Progress & Outcome Auditing

Progress and outcome based auditing and their implications with funding categorisation

There are two main auditing types in the Catalyst funding process which can be considered against how they impact funding categorisation.

Progress auditing

Progress auditing concerns the execution of a funded proposal. The community needs to know how a funded proposal is progressing and when execution is complete.

Relevance to funding categorisation

Progress auditing has little to no relevance to funding categorisation as this auditing is applied to every funded proposal regardless of what they are executing and trying to achieve. The purpose of progress auditing is to determine the amount of progress achieved by a given proposal and when that proposal is completed.

Responsibility for submission and audits

The funded proposer is responsible for submitting their progress updates. Full time contributors for Catalyst would be suitable candidates to be responsible for ensuring that progress reports are submitted and to respond to issues concerning proposal execution. The community can also be involved and can even be incentivised to be part of this process of auditing the progress of funded proposals.

Outcome auditing

Outcome auditing concerns whether the execution of a given funded proposal has met any the objectives set out by the community or set by the proposal team themselves. The community is looking to understand whether a funded proposal resulted in a positive impact or that helped push a certain objective forward in a positive direction.

Relevance to funding categorisation

Outcome auditing is highly relevant to funding categorisation. Funding categorisation deals with what proposal types can be submitted in the funding categorisation along with the budget that is made available to those proposal types. The funding that is available for certain proposal types will impact whether certain objectives can be met and what proposals the community will be able to audit against meeting those objectives.

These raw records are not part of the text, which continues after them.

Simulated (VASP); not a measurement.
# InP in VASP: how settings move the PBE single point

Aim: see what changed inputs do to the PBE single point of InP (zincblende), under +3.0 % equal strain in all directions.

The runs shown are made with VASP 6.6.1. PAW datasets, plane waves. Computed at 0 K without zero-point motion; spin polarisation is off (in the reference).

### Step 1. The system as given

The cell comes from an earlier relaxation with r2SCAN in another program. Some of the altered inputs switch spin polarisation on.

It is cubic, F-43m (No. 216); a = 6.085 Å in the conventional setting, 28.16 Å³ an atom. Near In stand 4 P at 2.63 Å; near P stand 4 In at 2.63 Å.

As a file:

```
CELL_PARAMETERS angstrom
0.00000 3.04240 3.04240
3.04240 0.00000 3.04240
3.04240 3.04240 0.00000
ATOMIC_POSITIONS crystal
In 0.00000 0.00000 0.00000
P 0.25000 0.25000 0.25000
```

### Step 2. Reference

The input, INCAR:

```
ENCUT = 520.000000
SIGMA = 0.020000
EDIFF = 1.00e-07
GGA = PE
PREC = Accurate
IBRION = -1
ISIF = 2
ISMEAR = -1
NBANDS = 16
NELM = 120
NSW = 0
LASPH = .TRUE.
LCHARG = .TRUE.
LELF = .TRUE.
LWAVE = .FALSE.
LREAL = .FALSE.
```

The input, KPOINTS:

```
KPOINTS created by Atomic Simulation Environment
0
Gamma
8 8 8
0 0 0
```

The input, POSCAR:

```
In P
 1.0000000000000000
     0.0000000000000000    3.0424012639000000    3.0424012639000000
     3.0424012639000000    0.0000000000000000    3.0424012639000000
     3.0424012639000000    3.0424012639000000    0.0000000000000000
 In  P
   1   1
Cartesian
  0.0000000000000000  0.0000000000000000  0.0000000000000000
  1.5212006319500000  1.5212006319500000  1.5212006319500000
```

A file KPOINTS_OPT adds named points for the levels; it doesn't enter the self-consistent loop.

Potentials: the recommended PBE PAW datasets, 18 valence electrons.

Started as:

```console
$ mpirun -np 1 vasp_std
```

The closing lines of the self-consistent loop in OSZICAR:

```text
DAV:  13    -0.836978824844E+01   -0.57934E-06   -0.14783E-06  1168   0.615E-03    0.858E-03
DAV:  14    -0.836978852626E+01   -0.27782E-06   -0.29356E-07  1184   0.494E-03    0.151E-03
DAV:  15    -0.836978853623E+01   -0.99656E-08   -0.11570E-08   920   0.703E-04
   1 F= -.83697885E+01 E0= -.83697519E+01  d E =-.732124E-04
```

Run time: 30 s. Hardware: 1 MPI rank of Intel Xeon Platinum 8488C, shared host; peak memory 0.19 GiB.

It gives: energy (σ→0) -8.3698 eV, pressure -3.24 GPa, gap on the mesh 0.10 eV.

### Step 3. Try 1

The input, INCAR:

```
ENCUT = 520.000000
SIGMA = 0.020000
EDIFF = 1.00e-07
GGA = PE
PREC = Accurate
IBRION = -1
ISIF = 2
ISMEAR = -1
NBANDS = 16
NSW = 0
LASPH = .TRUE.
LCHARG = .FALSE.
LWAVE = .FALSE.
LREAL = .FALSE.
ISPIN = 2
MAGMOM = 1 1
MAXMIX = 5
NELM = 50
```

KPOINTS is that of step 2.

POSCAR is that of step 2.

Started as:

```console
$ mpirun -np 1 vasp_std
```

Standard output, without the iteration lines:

Responsibility for submission and audits

The funded proposer is responsible for recording any metrics or feedback that help to provide evidence towards meeting objectives. Both full time Catalyst contributors and the whole community would be responsible for determining whether those results are accurate and whether the proposers did indeed meet or partially meet the objectives that were set out.

Summary

  • Guidance and processes are needed for the auditing of any proposal type surrounding their progress and execution. Progress auditing does not need to be tied to how funding categorisation decisions are made and how it is structured.

  • Funding categorisation needs to consider the impact on auditing around whether objectives are being met against the budget that has been distributed.

  • Auditing around outcome is an important consideration for funding categorisation however this does not mean that the auditing metrics must be attached to the funding categorisation itself. Instead it is just an acknowledgement they are interconnected.